Local Potter Invited To Study In Japan

This past May, Palisades potter Jane Herold was invited to take part in the Mashiko International Ceramic Festival 2006 in Japan. She joined nineteen other potters from Europe, North America, Korea, Japan and Australia to spend three weeks living and working in the town of Mashiko, in Tochigi Prefecture, about two hours by train from Tokyo.

The town has become a center for Japanese folk-art traditions ever since Hamada Shoji (1894-1978), a leading 20th Century ceramics folk-artist, established his studio there after studying pottery in Japan and in England.

Together with English potter Bernard Leach and the philosopher Yanagi Soetsu, Hamada started the Mingei movement in 1926, which sought to revive rapidly disappearing ceramics techniques that were being drowned in a rising tide of industrial production.

In 1955, Hamada was named a Living National Treasure of Japan.

Today his studio has become a museum and resource for all those interested in the traditional techniques of Japanese pottery, and the village has more than 300 pottery studios in operation, many of which are carrying on the legacy of Hamada’s vision.

Eastern Ideas Enrich Western Practice

Jane Herold returned to her pottery studio in Palisades from her sabbatical full of enthusiasm for all that she had learned.

"We made pots using the local Mashiko clay and in my case a Japanese wheel and then loaded and fired a five-chamber climbing wood kiln. The clay, the slow wheel, and the traditional glazes all contributed to much softer, quieter pots than I’m accustomed to with my western eyes.
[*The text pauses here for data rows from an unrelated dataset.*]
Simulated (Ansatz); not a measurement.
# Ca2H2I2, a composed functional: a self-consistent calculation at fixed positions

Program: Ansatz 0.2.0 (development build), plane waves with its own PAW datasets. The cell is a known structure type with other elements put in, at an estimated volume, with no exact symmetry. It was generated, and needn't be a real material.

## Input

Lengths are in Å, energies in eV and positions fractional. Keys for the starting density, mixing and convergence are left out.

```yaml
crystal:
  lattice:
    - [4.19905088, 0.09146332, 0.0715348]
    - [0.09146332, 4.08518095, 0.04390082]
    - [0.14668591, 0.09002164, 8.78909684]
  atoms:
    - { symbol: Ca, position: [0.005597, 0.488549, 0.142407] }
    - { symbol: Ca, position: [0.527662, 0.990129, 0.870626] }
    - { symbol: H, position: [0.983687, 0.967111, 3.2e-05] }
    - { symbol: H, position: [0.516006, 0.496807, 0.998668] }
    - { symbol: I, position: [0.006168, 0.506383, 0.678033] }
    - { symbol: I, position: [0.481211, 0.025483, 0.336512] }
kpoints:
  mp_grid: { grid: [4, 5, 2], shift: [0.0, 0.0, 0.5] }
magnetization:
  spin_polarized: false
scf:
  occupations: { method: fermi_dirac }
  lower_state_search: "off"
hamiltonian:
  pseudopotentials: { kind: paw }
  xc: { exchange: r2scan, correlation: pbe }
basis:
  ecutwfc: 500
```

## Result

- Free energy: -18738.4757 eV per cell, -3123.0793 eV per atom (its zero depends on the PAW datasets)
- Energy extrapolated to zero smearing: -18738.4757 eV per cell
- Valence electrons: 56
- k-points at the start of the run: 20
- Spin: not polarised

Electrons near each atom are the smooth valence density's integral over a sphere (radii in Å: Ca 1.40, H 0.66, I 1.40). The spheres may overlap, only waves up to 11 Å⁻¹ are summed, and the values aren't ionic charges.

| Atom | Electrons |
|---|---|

"The food was not only delicious and healthy, but beautiful and appeared seemingly by magic three times a day due to the hard work of a wonderful group of very talented local potters. Pots and food are such a duet in Japan you really can’t consider one without the other.

"We had the privilege of exhibiting our work in Hamada Shoji’s house, and of presenting our lectures in the same rooms where Bernard Leach, Yanagi Soetsu and Hamada gave birth to the Mingei movement. This movement emphasized the value of things being created in a certain spirit—i.e. pre-industrial, independent of academic training, and based on traditional ways of working. It can be very briefly hinted at by Hamada’s philosophy of “honest spirit and technique.” I also saw a spirit of playfulness especially in the work of the Koreans, which was both freeing and inspiring.

"Japan was too different to begin to explain in words, but I’m excited to see how this experience will gradually influence my pots, and ways of working, and I hope even a way of being.”